Review after the 7 edition of 3…2…1…DANCE!

Review after the 7 edition of 3…2…1…DANCE!

With great pleasure we encourage you to read the text after 7th edition of 3…2…1…DANCE! choreographic competition written by Natalia Wilk.

To appreciate, not to judge.

About democracy in the contest.

The 3…2…1…DANCE! choreographic competition

Krakow Choreographic Centre

4th-5th March 2017

The idea of preserving democracy in situation of the contest may not be adequate and may not correspond to the practice of rules, where we select the best. Meanwhile The Choreographic Competition 3…2…1…DANCE! organized by Krakow Choreographic Centre measures with such understanding of competitiveness, which does not choose the best, but appreciates individuality and diversity. How the implementation of such assumptions looks in practice we saw at this year’s edition of the contest which took place at 4th and 5th March 2017 in Nowa Huta Cultural Centre. The seventh edition of the 3…2…1…DANCE! choreographic competition turned out to be sentimental and in many ways unique. Organized from seven years competition is addressed to choreographic artists from all of the word. Of the nearly 50 submitted applications, the record number of 16 were qualified.

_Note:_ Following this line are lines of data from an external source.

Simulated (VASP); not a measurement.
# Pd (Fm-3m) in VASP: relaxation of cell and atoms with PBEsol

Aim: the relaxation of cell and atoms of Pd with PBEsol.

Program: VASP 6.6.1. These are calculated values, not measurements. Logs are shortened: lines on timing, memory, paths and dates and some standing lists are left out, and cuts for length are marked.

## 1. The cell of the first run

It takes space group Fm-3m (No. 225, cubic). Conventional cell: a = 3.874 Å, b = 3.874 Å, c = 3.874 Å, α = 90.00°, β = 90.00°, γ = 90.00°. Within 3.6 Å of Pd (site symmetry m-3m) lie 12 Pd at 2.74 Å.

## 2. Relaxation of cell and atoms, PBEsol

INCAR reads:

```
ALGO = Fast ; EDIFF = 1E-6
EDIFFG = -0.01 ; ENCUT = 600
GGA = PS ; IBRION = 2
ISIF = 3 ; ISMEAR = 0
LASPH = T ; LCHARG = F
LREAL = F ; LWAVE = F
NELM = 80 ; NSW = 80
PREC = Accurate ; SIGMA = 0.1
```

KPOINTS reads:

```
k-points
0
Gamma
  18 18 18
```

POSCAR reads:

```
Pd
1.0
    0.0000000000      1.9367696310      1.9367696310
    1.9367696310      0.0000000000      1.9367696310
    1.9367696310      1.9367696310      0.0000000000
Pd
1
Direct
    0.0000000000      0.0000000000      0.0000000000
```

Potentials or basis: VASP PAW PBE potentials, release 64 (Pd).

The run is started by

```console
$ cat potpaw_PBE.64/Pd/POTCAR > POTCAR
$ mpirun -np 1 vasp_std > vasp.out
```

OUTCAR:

The first selection is already an introduction to the characteristics of the meeting – the democracy in the competition. It seems that organizers are taking care of it in the consistent way. In 16 qualified works we’ve seen a diverse mix of choreographic forms. The program was arranged without stylistic preferences, without specifying a particular choreographic practice. Participants came from different countries and numerous of dance contexts. Therefore the jury’s choice was not easy. It’s not a simple task to distinguish one work among the broad and not necessarily comparable range of proposals.

This offer told us to focus on the one basic criterion – choreography, including how it could be understood and in accordance with its individual defining – what aspects of presentation could possibly bring the award.

The decisions of jury is another example of transparency and democracy principles implementation. Each of the jurors gives her/his awards individually and without consultation with the rest of jury members. Also without need to convincing anyone to her/his right. Jury had two available prizes and according to their own preferences, they could give first or second prize to these choreographers, which they personally wanted to highlight.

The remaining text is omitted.